It was founded in 1708 by a landowner called Henry Birkhead who believed that "the reading of the ancient poets gave keenness and polish to the minds of young men." Because of the emphasis on "ancient poets", professors routinely delivered their lectures in Latin – even when quoting Shakespeare.

A century and a half after the professorship was born, Matthew Arnold was the first-ever prof to lecture in English in 1865. Since then, WH Auden, Robert Graves, James Fenton and the Dylan-worshipping Christopher Ricks have all held the post, with its gruelling duties of giving one public lecture a term and raising the profile of poetry inside the university.

Ricks steps down next month, and Oxford graduates are lining up like pompom-waving cheerleaders to vote their favourite candidates into his vacated throne: supporting my old friend Ruth Padel will be the biographer Victoria Glendinning, the philosopher AC Grayling, and Sir Jeremy Isaacs. Against her in this two-horse Parnassian gallop is Derek Walcott, the St Lucia-born poet and 1992 Nobel literature laureate. His fans include Marina Warner, Hermione Lee and the Booker prize-winner Alan Hollinghurst.

The chair of the English faculty board, Dr Sally Mapstone, has said: "The two candidates... both have excellent credentials for the post, and each has an outstanding record as an ambassador for the subject. It would be a great privilege to have either of them as Oxford's professor of poetry for the next five years."

Have Walcott's fans all forgotten the shadows of sexual harassment allegations that have swirled around their man over the years? Should one not mention Ms Nicole Niemi, 30 years his junior, who came forward in 1995 to claim that, when she was a creative writing graduate student in the 1980s, Walcott threatened to fail her unless she went to bed with him? When she declined, she alleged that he told her the play she'd written for the course couldn't, in that case, be produced. Years after the event, Ms Niemi was looking for half a million dollars in compensation and punitive damages before the claim was eventually settled.

This allegation might have been smoothed over, had it not been for an earlier, unnamed accuser who, hours after Walcott won the Nobel prize, accused him of being an "academic sexual predator" while he taught at Harvard in 1982. Confronted with her testimony, Walcott confirmed it was accurate, or so reported the magazine, The Harvard Crimson.

It's reproduced at length in a study of priapic academics called The Lecherous Professor, by Billie Wright Dziech and Linda Weiner. The student claimed Walcott took her for an after-class coffee at the science centre, saying to her: "I don't want to talk about poetry," and asking her to describe what she did with a recent boyfriend. When she told him to get lost, he said, "Imagine me making love to you. What would I do?" He then propositioned her and she declined, but he proposed they share a secret code so that if her asked her, in class, "Oui?" she could say "Oui" back. The book relates that she failed to say, "Oui" at any point but told an adviser, who suggested she write to Walcott asking him to cease these games. According to the anonymous accuser the poet stopped harrassing her, but ignored her in class and gave her a C grade (later amended to a Pass by the university.)

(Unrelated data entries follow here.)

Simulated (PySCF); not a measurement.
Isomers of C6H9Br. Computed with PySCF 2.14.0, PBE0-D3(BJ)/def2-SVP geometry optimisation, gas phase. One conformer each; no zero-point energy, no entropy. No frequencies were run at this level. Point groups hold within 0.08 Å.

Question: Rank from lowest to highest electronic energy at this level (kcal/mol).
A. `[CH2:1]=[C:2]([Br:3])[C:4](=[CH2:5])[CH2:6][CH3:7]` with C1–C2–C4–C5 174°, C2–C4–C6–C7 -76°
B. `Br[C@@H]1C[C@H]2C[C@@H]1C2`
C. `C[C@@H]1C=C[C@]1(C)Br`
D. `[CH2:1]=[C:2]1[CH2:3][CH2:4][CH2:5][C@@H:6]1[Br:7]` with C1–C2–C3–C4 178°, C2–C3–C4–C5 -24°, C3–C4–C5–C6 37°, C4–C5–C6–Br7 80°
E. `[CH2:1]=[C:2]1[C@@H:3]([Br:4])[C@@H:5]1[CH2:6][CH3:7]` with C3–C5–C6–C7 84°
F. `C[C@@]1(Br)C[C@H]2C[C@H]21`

What's troubling is that, when asked about his behaviour by the Harvard grandees, Walcott is alleged to have said his teaching style was "deliberately personal and intense"; his success with students was because of the way he "drove" them to include "everything in their lives" in their poetry (not necessarily excluding, it might appear, their tutor's body).

I think it's the implication that a teacher's "personal and intense" involvement in his students' lives (and possibly beds) will make them better poets that I find most creepy; as if having sex with them would bestow an invaluable creative gift.

Last November, it was reported that Barack Obama had been seen leafing through Walcott's collected poems. Many people thought the Caribbean Homer might be invited to become Inaugural Poet at the new president's swearing-in. One can only wonder why the invitation never came.